Multimedia Information and Signal Processing
Workload
5 ECTS
Prerequisites
Basic knowledge in probability theory, linear algebra and computer programming.
Description
Digital processing is playing an increasingly important part in modern multimedia applications with the development of faster processors and high bandwidth networks allowing many new applications appearing. Most multimedia systems require reliable and efficient methods for extracting different model-parameters, for example for compression, for enhancement or for classification.
Understanding the different methods and their limits for such a parameter estimation and classification is therefore crucial both for the design and evaluation of the entire multimedia system.

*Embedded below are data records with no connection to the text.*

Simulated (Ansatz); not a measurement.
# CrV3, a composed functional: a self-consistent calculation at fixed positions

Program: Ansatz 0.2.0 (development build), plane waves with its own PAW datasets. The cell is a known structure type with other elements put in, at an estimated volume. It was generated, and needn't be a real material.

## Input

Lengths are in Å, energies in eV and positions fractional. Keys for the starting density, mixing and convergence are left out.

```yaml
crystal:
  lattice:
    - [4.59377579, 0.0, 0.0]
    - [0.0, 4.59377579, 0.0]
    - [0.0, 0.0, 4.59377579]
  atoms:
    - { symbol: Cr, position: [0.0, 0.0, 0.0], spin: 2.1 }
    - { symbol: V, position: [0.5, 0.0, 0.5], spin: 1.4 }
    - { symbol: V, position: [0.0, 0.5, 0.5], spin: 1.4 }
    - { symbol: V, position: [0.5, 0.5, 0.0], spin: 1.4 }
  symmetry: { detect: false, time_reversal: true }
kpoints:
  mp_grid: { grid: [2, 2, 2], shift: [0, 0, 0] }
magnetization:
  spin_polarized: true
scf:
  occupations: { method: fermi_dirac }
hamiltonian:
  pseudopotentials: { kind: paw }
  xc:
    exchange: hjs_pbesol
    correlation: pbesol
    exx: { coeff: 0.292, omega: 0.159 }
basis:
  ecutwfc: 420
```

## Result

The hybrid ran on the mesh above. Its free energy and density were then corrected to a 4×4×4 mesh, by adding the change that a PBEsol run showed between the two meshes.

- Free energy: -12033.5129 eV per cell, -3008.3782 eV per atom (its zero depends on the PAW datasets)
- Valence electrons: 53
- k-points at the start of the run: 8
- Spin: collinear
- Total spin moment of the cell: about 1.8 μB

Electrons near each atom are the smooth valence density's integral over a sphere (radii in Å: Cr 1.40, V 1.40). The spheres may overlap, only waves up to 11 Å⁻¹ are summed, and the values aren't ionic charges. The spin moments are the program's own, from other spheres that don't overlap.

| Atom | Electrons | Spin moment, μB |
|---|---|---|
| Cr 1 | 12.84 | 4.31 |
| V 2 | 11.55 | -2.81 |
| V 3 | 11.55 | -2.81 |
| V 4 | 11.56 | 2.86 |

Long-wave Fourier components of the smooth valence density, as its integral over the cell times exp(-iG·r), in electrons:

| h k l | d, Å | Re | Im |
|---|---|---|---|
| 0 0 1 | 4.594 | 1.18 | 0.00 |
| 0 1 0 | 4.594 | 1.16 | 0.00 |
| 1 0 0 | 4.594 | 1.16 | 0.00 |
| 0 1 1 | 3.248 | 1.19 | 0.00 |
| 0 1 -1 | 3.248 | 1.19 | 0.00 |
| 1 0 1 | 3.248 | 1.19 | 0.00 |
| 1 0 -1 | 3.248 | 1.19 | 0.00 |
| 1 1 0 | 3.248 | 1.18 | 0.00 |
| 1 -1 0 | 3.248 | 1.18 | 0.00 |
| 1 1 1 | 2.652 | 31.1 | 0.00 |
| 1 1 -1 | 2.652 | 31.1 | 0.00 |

The purpose of the theme study is to estimate or extract relevant parameters or information of a multimedia signal, which can subsequently be used for automated classification or analysis. Examples of such multimedia signal include biometrics, images and video, audio and speech signals, and examples of the classification or analysis process include identity verification, speech recognition, and music information retrieval.
A prototype of systems such as speaker identification, music classification and visual signature verification will be implemented on PCs or smart phones.
Topics covered include:
- Acquisition and representation of multimedia signals
- Feature extraction from speech, music, images, etc.
- Bayes decision theory: Bayes rule, loss function
- Supervised learning (of classification and regression functions): K-nearest neighbors, decision trees, linear regression, linear discriminant analysis
- Unsupervised learning (for clustering, density estimation and dimensionality reduction):
K-means, Gaussian mixture model, principal component analysis - Model selection: bias and variance, boosting and cross-validation
- Applications
Texts

F. Camastra and A. Vinciarelli, Machine Learning for Audio, Image and Video Analysis: Theory and Applications. Springer, 2008.
Google Books
Richard O. Duda, Peter E. Hart, David G. Stork, Pattern Classification, Second Edition.
Wiley Interscience, 2001.
S.V. Vaseghi, Multimedia Signal Processing: Theory and Applications in Speech, Music and Communications. Wiley, 2007.
Google Books
Lecturers
Zheng-Hua Tan is an Associate Professor in the Department of Electronic Systems at Aalborg University, Denmark.
He received the B.S. and M.S. degrees in electrical engineering from Hunan University, China, in 1990 and 1996, respectively, and the Ph.D. degree in electronic engineering from Shanghai Jiao Tong University, China, in 1999. He was a postdoctoral fellow in the Department of Computer Science at KAIST, Korea, and an Associate Professor in the Department of Electronic Engineering at Shanghai Jiao Tong University, China.
His research interests include speech recognition, noise robust speech processing, multimedia signal and information processing, multimodal human-computer interaction, and machine learning.
He has a long-time experience in teaching with a focus on these areas. He edited the book Automatic Speech Recognition on Mobile Devices and over Communication Networks (Springer, 2008), and is the Lead Guest Editor of the Special Issue on Speech Processing for Natural Interaction with Intelligent Environments for the IEEE Journal of Selected Topics in Signal Processing. He serves as an Editorial Board Member for Elsevier Computer Speech and Language, and the International Journal of Data Mining, Modelling and Management, and as an Associate Editor for the IEEE Journal of Selected Topics in Signal Processing. He is a Senior Member of the IEEE.

Dr. Jensen was an Associate Editor for the IEEE Transactions on Signal Processing and is currently Member of the Editorial Board of Elsevier Signal Processing and the EURASIP Journal on Advances in Signal Processing. He is a recipient of an European Community Marie Curie Fellowship, former Chairman of the IEEE Denmark Section and the IEEE Denmark Section’s Signal Processing Chapter.